I am angry.  The walls of my apartment suffocate me.  I yell at God.  Why?  What's the point?.  Some things don't ever seem to work out for the craziest reasons.  Now I begin to wonder if God isn't toying with me.  I sit angrily by my bed, refusing to sleep until God gives me some sort of answer.

3:00 Northgate

That pops up in my thoughts.  I wonder where it came from.  Usually these random thoughts, I don't heed.  But this time, I had to know, what happened if I listened?

The next day, I drove down the interstate.  I park my car at about 3:05 on a street near the bustling Northgate mall.  Now what Lord?  

I get out and begin walking.  I ask God to reveal who I'm supposed to meet today.  I look around at the people nearby.  Not that one.  Not that one.  I keep walking with faith, that God would reveal who I was to show His love to this day.  There's a reason I'm here.  A guys walks beside me, talking to himself.  He has a hitch in his step and looks clearly drunk, high, crazy, or possibly all three!  He is dirty and looks like he hasn't had a bath in months.

This one.

Lord, but this one's crazy!

He walks behind me as I cross the street and I pray.

Lord, if he follows me, then I will know he is the one.

He follows me.  Then I switch directions and wait by a light post.  I test the Lord yet again.

Lord, if he turns this way, then I will greet him at this light post.

He looks like he is about to enter the mall but then all of a sudden he changes directions and walks directly toward me.  Yep, this is the one alright.  I introduce myself and invite him to lunch.  He calls himself "John Paul."  He eats with lightning speed.  I try to ask him about his life but he responds with short answers.  I ask him if he has kids and he doesn't know.  He says he may have had some before.  
"Before what?," I had asked.  
"I mean...when I was younger...," he stammered.
I fed him, I served him, but I felt like I failed to connect with him.  I don't get much time with him before he downs his lunch.  I ask if I can pray for him with anything and he says to pray that he gets more money.  Then he got up to leave.   
"Thank you," he said.  I could tell he meant it.
I responded with "Yep."

Yep?!  It's amazing God desires to work through me, or any of us, at all.  After he left, I knew the correct response would have been: "don't thank me, thank the Lord, he's the only reason I'm here."  That was the absolute truth.  I would have never gone to that place, at that time, and had lunch with that individual if it wasn't for the Lord!  
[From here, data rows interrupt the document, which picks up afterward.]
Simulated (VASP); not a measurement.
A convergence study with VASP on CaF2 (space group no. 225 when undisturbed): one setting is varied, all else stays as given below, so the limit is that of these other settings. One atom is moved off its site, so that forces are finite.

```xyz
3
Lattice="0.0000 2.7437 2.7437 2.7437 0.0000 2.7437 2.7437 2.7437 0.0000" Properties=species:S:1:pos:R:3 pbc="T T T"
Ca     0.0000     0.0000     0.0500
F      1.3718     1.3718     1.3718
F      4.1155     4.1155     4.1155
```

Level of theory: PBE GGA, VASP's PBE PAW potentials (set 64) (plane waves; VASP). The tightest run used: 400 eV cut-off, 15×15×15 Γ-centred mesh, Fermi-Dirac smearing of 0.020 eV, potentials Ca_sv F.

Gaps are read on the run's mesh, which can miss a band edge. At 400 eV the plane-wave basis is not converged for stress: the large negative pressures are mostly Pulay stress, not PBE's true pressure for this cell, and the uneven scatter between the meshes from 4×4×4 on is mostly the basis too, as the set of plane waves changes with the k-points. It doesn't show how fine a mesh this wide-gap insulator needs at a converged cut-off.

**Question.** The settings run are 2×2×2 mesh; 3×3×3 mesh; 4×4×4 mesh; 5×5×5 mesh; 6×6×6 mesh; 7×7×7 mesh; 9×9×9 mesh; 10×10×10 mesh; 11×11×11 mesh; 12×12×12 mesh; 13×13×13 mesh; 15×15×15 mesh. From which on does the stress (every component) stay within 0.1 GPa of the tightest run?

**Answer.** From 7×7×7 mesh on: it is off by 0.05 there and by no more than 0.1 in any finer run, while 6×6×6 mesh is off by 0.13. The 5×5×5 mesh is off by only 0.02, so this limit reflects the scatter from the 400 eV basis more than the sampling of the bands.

He left to go back to his addictive life, living from drink to drink and hit to hit. 

Lord, why him?

I knew two things.  One was that I found the right guy.  The other is I would have no idea why God sent me to him that moment until I got to heaven. 

Through that experience, the Lord taught me about being truly open to His leading.  In my daily life, I am too often closed in my own plans to what He would have me do each moment.  How many opportunities am I missing along the way?        

9/11 and bin Laden: What is True Victory?

Do not be overcome by evil, but overcome evil with good. - Romans 12:21

I watched on the news as my fellow countryman celebrated a man being killed.  It left me with a sick feeling in the pit of my stomach.  True, he was a mass murderer.  True, he was probably planning future attacks on our country.  After 9/11, hearing all those stories of sacrifice, the way everyone united in an effort to help one another, I was proud to be an American.  But I was not on this day.  I thought of al Qaeda members who loved bin Laden watching the news of people celebrating his death.  What must they be feeling?  Our hate for that man will fuel their hate for us.  The world has not become a better place, on the contrary more hate has been sowed.  I think Gandhi may have put it best: An eye for an eye makes the whole world blind.

Maybe I'm an idealistic fool, but I believe true victory would have looked something like this:
        
---------------------------------------------------------------------

        The towers fall.  The people come together to mourn.  A sense of togetherness envelops the nation.  Citizens pray for the victims and their families of the terrible tragedy. 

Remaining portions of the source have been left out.